Blogs > Cliopatria > Noted Here and There ...

Feb 28, 2005 3:02 pm


Noted Here and There ...



Even Inside Higher Ed takes note of Caleb McDaniel's"Dissertation Haiku" at Mode for Caleb.

In"Revenge of the Blog People!" the president-elect of the American Library Association, Michael Gorman of Cal State, Fresno, casts an amused, jaundiced eye at the e-world. He scorns Google's lack of selectivity, the hope that digitized books can put primary and secondary sources at our finger-tips, and the thoughtless and badly written criticism of him by the"Blog People." I haven't the faintest idea who they would be.

Publius Pundit has a roundup of news on massive protests in Lebanon.

In"Ward & Newt & Tenure," Inside Higher Ed's Scott Jaschik catches Newt Gingrich's mistaken claim that academic speech was protected prior to the establishment of tenure early in the twentieth century.

Color photography was invented by the Lumiere brothers in 1903 and the French were the only ones who did color photographs during World War I. Have a look. It is a remarkable collection. Thanks to Maroonblog for the tip.
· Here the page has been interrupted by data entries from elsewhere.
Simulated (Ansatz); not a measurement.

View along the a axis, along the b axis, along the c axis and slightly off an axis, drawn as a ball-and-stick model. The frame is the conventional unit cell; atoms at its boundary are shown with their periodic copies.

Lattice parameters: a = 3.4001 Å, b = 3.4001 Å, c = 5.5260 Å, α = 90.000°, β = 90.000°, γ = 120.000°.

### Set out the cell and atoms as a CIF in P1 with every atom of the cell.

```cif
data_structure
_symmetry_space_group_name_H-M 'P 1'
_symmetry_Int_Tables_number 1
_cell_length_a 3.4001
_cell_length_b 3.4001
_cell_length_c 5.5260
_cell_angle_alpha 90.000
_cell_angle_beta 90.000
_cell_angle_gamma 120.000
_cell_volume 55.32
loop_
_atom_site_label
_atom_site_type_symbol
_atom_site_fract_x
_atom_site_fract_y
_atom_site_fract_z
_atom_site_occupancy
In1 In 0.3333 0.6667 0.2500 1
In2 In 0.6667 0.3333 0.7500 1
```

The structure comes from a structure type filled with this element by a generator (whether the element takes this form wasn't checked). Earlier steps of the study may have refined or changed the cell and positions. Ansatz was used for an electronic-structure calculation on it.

"Imaging the French Revolution" is a project sponsored by the Center for History & New Media at George Mason University and the History Department at UCLA for the American Historical Association. George Mason's Jack Censer and UCLA's Lynn Hunt discuss the project in an article for the American Historical Review, February 2005. They had previously collaborated on Liberty, Equality, Fraternity," which explored the French Revolution in images, text documents, songs, maps, essays, and a time-line. Censer and Hunt's more recent project focuses on graphic depictions of the crowd in the French Revolution. Its 42 images are supplemented by essays about and discussion of them."Image Tool" allows site visitors to examine the images in a variety of ways – zoom in for detail, overlay the images, change the opacity of the image, and so forth. The essays accompanying the images make clear that their authors learned from each other electronically as they revised their own interpretations of the images. Thanks to Clioweb for the tip.

Finally, browse through Clioweb's recommendations at the Library of Congress's American Memory": America at Work; America at Leisure, Motion Pictures from 1894-1915; Ansel Adams' Photographs of Japanese Internment at Manzanar, Baseball and Jackie Robinson, Civil War Maps, Panoramic Maps, Posters from the WPA, 1936-1943, and Slaves and the Courts.